Pages

Monday, July 28, 2008

Is it possible to socialize an infant?

Starting next month, Colin will be going to a Mother's (Father's in our case) Day Out program at Porter Memorial Church. To say I'm a ball of emotions is a huge understatement! While I'm excited to encourage him to play with others and meet new friends, I'm also scared to death that he's going to cry his eyes out and be miserable when we(Wes) leaves. I'm not expecting miracles, I realize on the first day that most kids will cry, but Colin has never stayed with anyone except me, Wes, and/or my mom. If he can't see one of the three of us at all times, you're going to hear about it! I just have to keep reassuring myself that this is for his own good and he needs to learn to be away from us and more importantly, learn to play with others. I also know that the teachers and other care givers at the church are not newbies, they've been down this road more times than I can count and I'm sure they've had many kids to cry when their parents leave. But none of them have been MY Colin! I'm just glad that Wes is the one who is going to drop him off and have to see the waterworks. I'm not sure I could leave him if he was crying. So someone please tell me you've been in my shoes and that it will get better!

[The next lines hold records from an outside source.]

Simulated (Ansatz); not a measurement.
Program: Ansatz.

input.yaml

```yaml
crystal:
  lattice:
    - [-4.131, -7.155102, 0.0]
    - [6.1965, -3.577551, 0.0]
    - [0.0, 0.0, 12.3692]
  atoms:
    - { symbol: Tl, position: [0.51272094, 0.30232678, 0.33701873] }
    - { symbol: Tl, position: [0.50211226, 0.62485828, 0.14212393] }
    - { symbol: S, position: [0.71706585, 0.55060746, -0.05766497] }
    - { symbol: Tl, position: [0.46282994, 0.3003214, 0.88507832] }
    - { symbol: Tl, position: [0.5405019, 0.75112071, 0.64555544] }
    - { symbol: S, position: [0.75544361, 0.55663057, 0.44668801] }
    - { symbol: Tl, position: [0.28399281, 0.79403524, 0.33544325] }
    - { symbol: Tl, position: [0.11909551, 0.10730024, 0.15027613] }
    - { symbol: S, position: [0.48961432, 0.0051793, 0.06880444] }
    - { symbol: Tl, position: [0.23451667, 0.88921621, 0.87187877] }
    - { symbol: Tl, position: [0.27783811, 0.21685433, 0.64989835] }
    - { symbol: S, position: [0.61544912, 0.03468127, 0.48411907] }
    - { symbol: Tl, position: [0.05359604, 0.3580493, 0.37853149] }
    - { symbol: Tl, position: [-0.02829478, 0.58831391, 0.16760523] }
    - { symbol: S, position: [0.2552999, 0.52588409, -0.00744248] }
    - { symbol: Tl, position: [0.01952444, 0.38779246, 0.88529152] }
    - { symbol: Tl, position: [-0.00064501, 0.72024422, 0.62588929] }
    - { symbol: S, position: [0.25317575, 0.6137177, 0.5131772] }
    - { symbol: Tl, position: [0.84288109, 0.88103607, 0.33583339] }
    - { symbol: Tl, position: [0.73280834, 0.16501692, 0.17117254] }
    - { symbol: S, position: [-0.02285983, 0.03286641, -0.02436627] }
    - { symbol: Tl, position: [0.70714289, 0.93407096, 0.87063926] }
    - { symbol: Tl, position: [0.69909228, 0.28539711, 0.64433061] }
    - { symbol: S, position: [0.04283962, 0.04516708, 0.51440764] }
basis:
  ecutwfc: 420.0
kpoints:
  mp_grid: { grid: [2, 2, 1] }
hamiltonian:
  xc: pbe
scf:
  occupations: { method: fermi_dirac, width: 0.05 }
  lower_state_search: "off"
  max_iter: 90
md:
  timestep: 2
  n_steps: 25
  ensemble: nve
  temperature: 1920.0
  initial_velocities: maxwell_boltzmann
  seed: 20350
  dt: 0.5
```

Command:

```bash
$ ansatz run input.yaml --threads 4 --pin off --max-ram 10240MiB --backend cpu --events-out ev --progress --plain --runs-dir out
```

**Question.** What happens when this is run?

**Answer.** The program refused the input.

In an attempt to begin this whole socialization process and begin to introduce him to playmates, he got to meet 2 new friends this weekend. The first was Silas. Our friends, Cara and Jason recently adopted Silas from China. He is almost 2 but is almost the exact same size as Colin. We took them dinner Saturday night and got to play a bit with him and their 2 girls, Madelyn and Caroline. Although they all played well, they all played separate. Colin was too busy discovering all the new toys and scouring to find the smallest pieces to put in his mouth (yes we have an issue with EVERYTHING going straight to the mouth). He was clingy towards me when we first got there but as soon as he was let loose in the toy room, he was just fine and didn't really even pay attention to Wes or I.

Sunday we went and played with my friend Angie's 2 little girls, Grace and Leah. Leah is about 6 months older than Colin but is very similar in disposition. Like Colin, Leah can't sit still for longer than 2 seconds. She is a daredevil and marches to the beat of a different drummer. I love their individuality though! Colin was more receptive to her, perhaps it's because he's such a flirt, but Leah wasn't so sure about someone else playing with HER toys. At one point she was sitting on the couch and Colin was over at her toy box. She spotted him and immediately started to get down off the couch, running towards him, while calling her big sister for backup! It was as if she was telling Grace, "Hey, we've got to protect our stuff from that intruder!" Colin was intrigued by her though and watched her intently while she was playing with some of her toys. I'm not sure if he thought she was cute or if he was learning from her. Nonetheless, it was refreshing again to see that he played well with others and didn't have to sit in my lap the whole time.

What I've learned is to put him amongst the toys and run like the wind to get out of sight - out of sight, out of mind...right?!! This is not going to be easy!

1 comment:

  1. Colin will be fine. And you're right- he needs to be with other children. Most of the things Carter has learned from the children he's around are great and have helped with his own development. And you could do what I do when Carter cries- at least he LIKES me! Think of it like that because there have been some days that although he cried and didn't want me to leave, he cried when I picked him up because he was having way too much fun! I'll be thinking about you guys.